Sunday, June 22, 2008

Numbers vs. Mojo
The Phillies are playing just really, really shitty baseball right now. As I write, they're about to be swept by Los Angeles of Anaheim of the Angels of Orange County of Nixonland, a defeat that will be their fifth straight, seventh out of eight, and ninth out of twelve. Depending on what happens in the Marlins-A's game now underway, they'll either be tied for the NL East division lead or one game ahead. Perhaps most exasperating is that the pitching has been relatively decent through most of this slide--much-maligned Opening Day starter Brett Myers gave them a good effort last night in a 6-2 loss, and ace Cole Hamels was great but for one pitch in seven innings today... and, as tends to happen when you hit a skid like this, the pitch was clobbered for a two-run homer.
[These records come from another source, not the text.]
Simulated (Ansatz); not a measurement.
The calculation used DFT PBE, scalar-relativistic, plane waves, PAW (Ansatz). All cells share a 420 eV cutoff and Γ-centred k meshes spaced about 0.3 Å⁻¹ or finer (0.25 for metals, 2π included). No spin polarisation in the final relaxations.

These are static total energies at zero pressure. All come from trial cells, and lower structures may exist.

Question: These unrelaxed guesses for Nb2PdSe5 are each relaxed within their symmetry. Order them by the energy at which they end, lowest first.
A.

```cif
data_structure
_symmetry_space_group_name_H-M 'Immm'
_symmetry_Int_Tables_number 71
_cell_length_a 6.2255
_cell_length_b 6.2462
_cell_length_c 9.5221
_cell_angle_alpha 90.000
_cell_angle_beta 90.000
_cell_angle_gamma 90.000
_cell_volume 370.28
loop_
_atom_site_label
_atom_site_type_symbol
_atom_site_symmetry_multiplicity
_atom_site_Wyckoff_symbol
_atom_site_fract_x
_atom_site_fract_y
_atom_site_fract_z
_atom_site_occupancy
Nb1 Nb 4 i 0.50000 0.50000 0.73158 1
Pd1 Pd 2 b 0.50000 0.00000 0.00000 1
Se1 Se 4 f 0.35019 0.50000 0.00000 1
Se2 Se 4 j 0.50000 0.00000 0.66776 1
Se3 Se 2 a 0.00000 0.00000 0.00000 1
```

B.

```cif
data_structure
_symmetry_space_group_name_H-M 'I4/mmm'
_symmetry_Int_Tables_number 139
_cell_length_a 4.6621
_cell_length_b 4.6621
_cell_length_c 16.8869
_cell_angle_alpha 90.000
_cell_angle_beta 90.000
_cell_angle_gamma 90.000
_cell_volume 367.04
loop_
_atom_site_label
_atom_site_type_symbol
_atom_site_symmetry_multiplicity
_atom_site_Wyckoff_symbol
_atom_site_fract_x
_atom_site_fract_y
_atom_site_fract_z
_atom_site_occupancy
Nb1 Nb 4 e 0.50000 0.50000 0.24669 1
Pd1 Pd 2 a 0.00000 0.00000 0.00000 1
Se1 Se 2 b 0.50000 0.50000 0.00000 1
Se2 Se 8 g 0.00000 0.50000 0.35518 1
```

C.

I probably watch on average something like three out of every four games, thanks to mlb.tv. But owing to a flukish departure from my usual practice of not much leaving the house, I've missed a bunch of the recent losses: one of the Boston games, the first two against the Angels. Probably because of that, until today's game, which I've watched in its entirety, I was able to view the skid with relative equanimity: over the course of a six-month season, every team hits stretches where they lose a lot. The Phillies have a very good offense, but over the last week or so they've totaled something like 15 hits. Their best hitter, Chase Utley, was 0 for 24 until a double earlier today... and just now, as I was typing this sentence, a bench player for Anaheim, Reggie Willits, made a diving catch to rob Pat Burrell of a double that would have put the tying run at second with one out in the 8th.

This premise--that baseball on a day-to-day basis shows near-infinite randomness within a broadly predictable framework over a longer stretch of time (or a vast number of simulations)--is at the core of the revolution in statistical analysis that has overtaken the game in the last 30 years, and especially in the last ten. But when you're watching it--when you see Reggie Willits make a diving catch to take one away from Burrell or Chase Utley visibly sag after another poorly executed at-bat--it doesn't feel like something that's rationally explained. It just sucks, and makes one want to sacrifice a chicken or artificially manifest a rainout in hopes of prompting some supernatural reversal of fortune.

2 comments:

Anonymous said...

yeah, I barely even watched them - spent more time on Spain-Italy on Sunday afternoon. Good match, and don't my friend Tony from South Philly this, but I was rooting for Spain. At least one of the teams I was pulling for was victorious.

My fear is that once the offense gets back on track, then Joe Sheehan's prediction will come true and the pen will implode.

David said...

Yep. I was expecting a slew of losses at some point because of bullpen meltdowns. An offensive outage while the pitchers are doing a fairly commendable job was not something I figured on. So we've still got at least one more bad stretch coming when Durbin returns to earth, Romero loses his mechanics, the Force deserts Lidge, etc.